You probably know, or should know, that your cellphone is tracking your location everywhere you go. But whether law enforcement officials should have access to that data is at the center of a constitutional debate.
Matt Blaze, a professor of computer and information science at the University of Pennsylvania, says location tracking is key to how the cell system operates.
“As you move around, your phone is constantly checking to see whether the tower that it’s currently registered with is the best one, or whether there’s a better tower with a stronger signal coming in range,” he says. Cellphone companies store that information so they can deliver better service.
That’s handy for the police. Law enforcement agencies across the country already subpoena phone location data regularly. The district attorney for Suffolk County, Mass., regularly asks phone companies for cellphone location information.
The subpoenas are “part of almost every major case, including homicide, in some cases, sexual assault, drug trafficking cases,” says Jake Wark, a spokesman for the office.
While the National Security Agency has conceded that it does collect records of U.S. phone traffic, it says it does not currently track the location of cellphones. But the agency also says that it would be legal to collect that information.
In Massachusetts, A Test Case
In many states, the use of that data has led to a movement to protect cellphone location information. One cellphone search, in particular, could serve as a test case for civil liberties groups challenging law enforcement’s access to such information.
Shabazz Augustine stands accused of murdering a former girlfriend nine years ago. Massachusetts state prosecutors want to use information they got about the location of his cellphone at the time.
Matt Segal, legal director of the ACLU of Massachusetts, told the state’s high court that the evidence should be thrown out, because police got it using a simple subpoena, not a search warrant.
“All the government has to show is that the information they’re requesting is relevant and material to an ongoing investigation,” Segal says.
That standard is too low, he says, and encourages searches before a crime is committed — like the collection of nearly all the nation’s phone traffic by the NSA. The government relies on that same relevance standard to justify collecting bulk phone records.
Now, groups like the ACLU are arguing in court that widespread use of cell location data shows that digital information needs stronger protections. Segal says it should be released only when it meets a higher standard: probable cause to show someone has committed a crime.
“What we’re focused on is the possibility that governments are obtaining this kind of location information on many people who have not committed crimes,” Segal says.
The ‘Third-Party Rule’
The New Jersey Supreme Court has already backed the idea that cellphone location information is so revealing, it should be better-protected. Montana, Maine and other states have also passed laws backing the same approach.

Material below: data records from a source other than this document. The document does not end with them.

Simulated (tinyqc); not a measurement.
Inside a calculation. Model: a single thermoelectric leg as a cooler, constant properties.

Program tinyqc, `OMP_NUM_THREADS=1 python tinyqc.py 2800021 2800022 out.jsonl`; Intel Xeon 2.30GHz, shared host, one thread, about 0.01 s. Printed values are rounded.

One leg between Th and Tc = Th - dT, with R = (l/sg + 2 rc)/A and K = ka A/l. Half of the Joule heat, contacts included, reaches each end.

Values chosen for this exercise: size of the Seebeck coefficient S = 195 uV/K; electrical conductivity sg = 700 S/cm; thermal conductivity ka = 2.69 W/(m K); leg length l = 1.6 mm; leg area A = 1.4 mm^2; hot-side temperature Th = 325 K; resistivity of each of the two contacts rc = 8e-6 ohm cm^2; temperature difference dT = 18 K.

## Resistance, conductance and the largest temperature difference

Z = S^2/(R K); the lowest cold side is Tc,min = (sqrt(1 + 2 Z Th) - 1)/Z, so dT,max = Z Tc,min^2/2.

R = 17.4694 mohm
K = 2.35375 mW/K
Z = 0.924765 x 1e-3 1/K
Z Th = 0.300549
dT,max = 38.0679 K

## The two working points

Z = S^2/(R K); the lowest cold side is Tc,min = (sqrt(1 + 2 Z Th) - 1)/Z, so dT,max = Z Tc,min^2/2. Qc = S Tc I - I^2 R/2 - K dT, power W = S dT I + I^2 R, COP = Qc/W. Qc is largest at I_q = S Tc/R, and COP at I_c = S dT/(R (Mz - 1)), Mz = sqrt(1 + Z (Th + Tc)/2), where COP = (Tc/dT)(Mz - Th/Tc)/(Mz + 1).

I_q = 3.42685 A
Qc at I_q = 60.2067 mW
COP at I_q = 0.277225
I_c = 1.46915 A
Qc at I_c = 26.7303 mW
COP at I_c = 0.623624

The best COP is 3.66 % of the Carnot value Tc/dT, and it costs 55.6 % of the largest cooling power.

Those state efforts have given hope to civil libertarians that they can get the federal courts to go along — something that might put chains on the NSA. But Orin Kerr, a law professor at George Washington University, says, not so fast.
“The state cases have no direct impact on federal standards, because they’re interpreting state constitutions, not the federal Constitution,” he says.
Federal courts have ruled consistently that the location of your cellphone is just like any other business record: already out of your possession, and not protected by the Fourth Amendment. Until the U.S. Supreme Court says otherwise, Kerr says, information you give to a provider is fair game.
“So far, courts have applied the third-party rule across the board. So as long as the information is disclosed to a third party, that’s it,” he says.
Civil liberties groups point out that federal standards rest on Supreme Court rulings that date back decades, before mobile technology became so commonplace. They hope a cascade of favorable decisions in the states might push the federal courts to see digital information differently.